A teenage model in New York City, Ms. Freeman was named Miss Subways in May 1941. She was 14 at the time and was helping to put her brother through Yale.

In her first film, “Till We Meet Again” (1944), she played a 15-year-old girl in wartime France. In film after film — “Junior Miss” (1945), “Dear Ruth” (1947), “Dear Wife” (1949), “Dear Brat” (1951) — she played a blond, beautiful, wide-eyed teenager.

In 1953, as a 27-year-old married mother, she complained to columnist Hedda Hopper about the burden of eternal youth. Asked what kind of role she wanted, Ms. Freeman, who was “curled up in a chair in [Hopper’s] den, primly dressed in a yellow pleated skirt and angora sweater,” replied:

“There’s a triangle love case in the courts right now, and the girl has to be an all-time dilly. I’d like to play a character like her.”

Hopper was stunned: “’Mona!’ I exclaimed.”

Three years later, the 30-year-old Ms. Freeman was wistful about her seemingly endless adolescence.

“It was fine for a while,” she told The Times. “Casting directors had only to find my agent’s number to fill that type of role. But just like driving the same road day after day, they’ve become a bore to me.”

Ms. Freeman appeared in many television productions, including “The United States Steel Hour,” “Playhouse 90,” and episodes of “Maverick,” “Perry Mason,” “Checkmate,” and “The Millionaire.” Her films included “Streets of Laredo” (1949), “The Heiress” (1949), “Copper Canyon,” (1950) and “Battle Cry” (1955). She also toured with Edward G. Robinson in a 1958 production of the Paddy Chayefsky play, “Middle of the Night.”

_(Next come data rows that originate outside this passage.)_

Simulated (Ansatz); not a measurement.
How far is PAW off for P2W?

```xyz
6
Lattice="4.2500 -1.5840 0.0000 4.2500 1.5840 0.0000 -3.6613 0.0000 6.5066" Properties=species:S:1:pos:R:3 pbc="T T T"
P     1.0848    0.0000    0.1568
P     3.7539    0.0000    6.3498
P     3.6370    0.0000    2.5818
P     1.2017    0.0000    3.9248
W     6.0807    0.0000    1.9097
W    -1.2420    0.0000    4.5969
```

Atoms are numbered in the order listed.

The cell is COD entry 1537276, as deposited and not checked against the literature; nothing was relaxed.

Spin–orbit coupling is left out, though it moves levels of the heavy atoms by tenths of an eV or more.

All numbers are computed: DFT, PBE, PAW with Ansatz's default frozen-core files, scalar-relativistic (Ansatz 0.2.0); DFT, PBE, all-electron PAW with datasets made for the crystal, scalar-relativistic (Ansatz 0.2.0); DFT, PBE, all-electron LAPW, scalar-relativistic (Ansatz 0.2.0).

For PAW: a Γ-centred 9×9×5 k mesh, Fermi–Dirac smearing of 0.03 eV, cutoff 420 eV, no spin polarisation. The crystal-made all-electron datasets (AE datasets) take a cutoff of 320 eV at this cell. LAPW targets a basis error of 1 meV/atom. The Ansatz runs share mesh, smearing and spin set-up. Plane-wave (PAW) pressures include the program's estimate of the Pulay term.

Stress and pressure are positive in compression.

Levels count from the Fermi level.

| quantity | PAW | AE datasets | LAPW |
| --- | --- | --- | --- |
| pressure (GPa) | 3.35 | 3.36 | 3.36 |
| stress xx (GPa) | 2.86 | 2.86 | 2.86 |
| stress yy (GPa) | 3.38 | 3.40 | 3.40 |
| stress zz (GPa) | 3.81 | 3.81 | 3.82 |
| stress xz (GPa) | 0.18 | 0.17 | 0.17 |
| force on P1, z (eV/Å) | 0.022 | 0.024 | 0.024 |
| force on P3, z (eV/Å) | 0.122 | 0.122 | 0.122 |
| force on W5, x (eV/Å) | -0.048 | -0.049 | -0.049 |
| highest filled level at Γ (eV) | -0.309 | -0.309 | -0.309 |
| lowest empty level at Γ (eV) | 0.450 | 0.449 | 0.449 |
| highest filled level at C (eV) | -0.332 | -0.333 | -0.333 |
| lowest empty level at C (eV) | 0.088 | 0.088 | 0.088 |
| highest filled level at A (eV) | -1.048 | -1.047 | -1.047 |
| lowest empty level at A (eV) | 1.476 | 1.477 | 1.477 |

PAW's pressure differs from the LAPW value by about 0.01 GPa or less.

Born in Baltimore, Monica Elizabeth Freeman was raised in Pelham, N.Y. Her marriage at 19 to Los Angeles auto dealer Pat Nerney ended in divorce seven years later. In 1961, she married Los Angeles businessman H. Jack Ellis and devoted herself to painting portraits, many of them on commission.

Ms. Freeman’s portrait of Mary See, the mother of the candy company’s founder, has been displayed for decades.

Ms. Freeman had a studio at home and owned a gallery.

“I didn’t dislike acting, but when I no longer needed the money I lost all interest,” she told the Toronto Star in 1988. “I haven’t even seen some of my pictures.”

But as miscast as she sometimes felt, she could have a good time on the set.

In a 2006 reminiscence, writer and director Larry Gelbart recalled Ms. Freeman bursting into laughter when he leaned over to kiss her during his audition for “Junior Miss.”

“He’s just so funny-looking,” she loudly whispered to director George Seaton.

When she composed herself, they tried the scene again.

“This time, being a pro, not wanting to waste any expensive camera time, Ms. Freeman laughs out loud a whole lot faster,” Gelbart wrote.

The part went to Mel Torme.

In addition to her daughter from her first marriage, who starred as Monie Ellis in the 1972 television film “Gidget Gets Married,” Ms. Freeman’s leaves six grandchildren and two great-grandchildren.